Obama yields on smog rule in face of GOP demands
WASHINGTON (AP) — In a dramatic reversal, President Barack Obama on Friday scrubbed a clean-air regulation that aimed to reduce health-threatening smog, yielding to bitterly protesting businesses and congressional Republicans who complained the rule would kill jobs in America’s ailing economy.
Withdrawal of the proposed regulation marked the latest in a string of retreats by the president in the face of GOP opposition, and it drew quick criticism from liberals. Environmentalists, a key Obama constituency, accused him of caving to corporate polluters, and the American Lung Association threatened to restart the legal action it had begun against rules proposed by President George W. Bush.
The White House has been under heavy pressure from GOP lawmakers and major industries, which have slammed the stricter standard as an unnecessary jobs killer. The Environmental Protection Agency, whose scientific advisers favored the tighter limits, had predicted the proposed change would cost up to $90 billion a year, making it one of the most expensive environmental regulations ever imposed in the U.S.
However, the Clean Air Act bars the EPA from considering the costs of complying when setting public health standards.
Obama said his decision was made in part to reduce regulatory burdens and uncertainty at a time of rampant questions about the strength of the U.S. economy.
Underscoring the economic concerns: a new report Friday that showed the economy essentially adding no jobs in August and the unemployment rate stubbornly stuck at 9.1 percent.
The regulation would have reduced concentrations of ground-level ozone, the main ingredient in smog, a powerful lung irritant that can cause asthma and other lung ailments. Smog is created when emissions from cars, power and chemical plants, refineries and other factories mix in sunlight and heat.
Republican lawmakers, already emboldened by Obama’s concessions on extending Bush-era tax cuts and his agreement to more than $1 trillion in spending reductions as the price for raising the nation’s debt ceiling, had pledged to try to block the stricter smog standards as well as other EPA regulations when they returned to Washington after Labor Day.
A spokesman for House Speaker John Boehner, R-Ohio, had muted praise for the White House Friday, saying that withdrawal of the smog regulation was a good first step toward removing obstacles that are blocking business growth.
“But it is only the tip of the iceberg when it comes to stopping Washington Democrats’ agenda of tax hikes, more government ‘stimulus’ spending and increased regulations, which are all making it harder to create more American jobs,” said Boehner spokesman Michael Steel.

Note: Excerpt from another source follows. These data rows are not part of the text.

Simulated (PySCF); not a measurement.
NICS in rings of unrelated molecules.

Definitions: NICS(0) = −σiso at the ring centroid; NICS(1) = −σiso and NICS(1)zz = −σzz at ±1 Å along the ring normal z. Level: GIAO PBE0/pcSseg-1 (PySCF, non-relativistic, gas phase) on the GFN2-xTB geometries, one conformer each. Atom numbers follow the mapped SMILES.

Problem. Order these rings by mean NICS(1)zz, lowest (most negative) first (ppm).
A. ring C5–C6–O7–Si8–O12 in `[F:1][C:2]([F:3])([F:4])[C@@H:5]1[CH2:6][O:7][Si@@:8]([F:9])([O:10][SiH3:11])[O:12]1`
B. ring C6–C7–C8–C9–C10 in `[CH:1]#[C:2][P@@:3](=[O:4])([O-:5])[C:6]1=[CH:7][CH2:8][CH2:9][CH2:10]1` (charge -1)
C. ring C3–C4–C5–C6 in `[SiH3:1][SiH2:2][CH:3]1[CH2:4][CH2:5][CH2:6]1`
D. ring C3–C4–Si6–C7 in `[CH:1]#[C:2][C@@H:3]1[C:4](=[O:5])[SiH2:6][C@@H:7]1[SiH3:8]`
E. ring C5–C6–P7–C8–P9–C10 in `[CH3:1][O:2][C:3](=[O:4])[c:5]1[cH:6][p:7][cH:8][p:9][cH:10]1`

Thomas Donohue, president of the U.S. Chamber of Commerce, said the move was “an enormous victory for America’s job creators, the right decision by the president and one that will help reduce the uncertainty facing businesses.”
White House officials said the president’s decision was not the product of industry pressure, and they said the administration would continue to fight other efforts by Republicans to dismantle the EPA’s authority.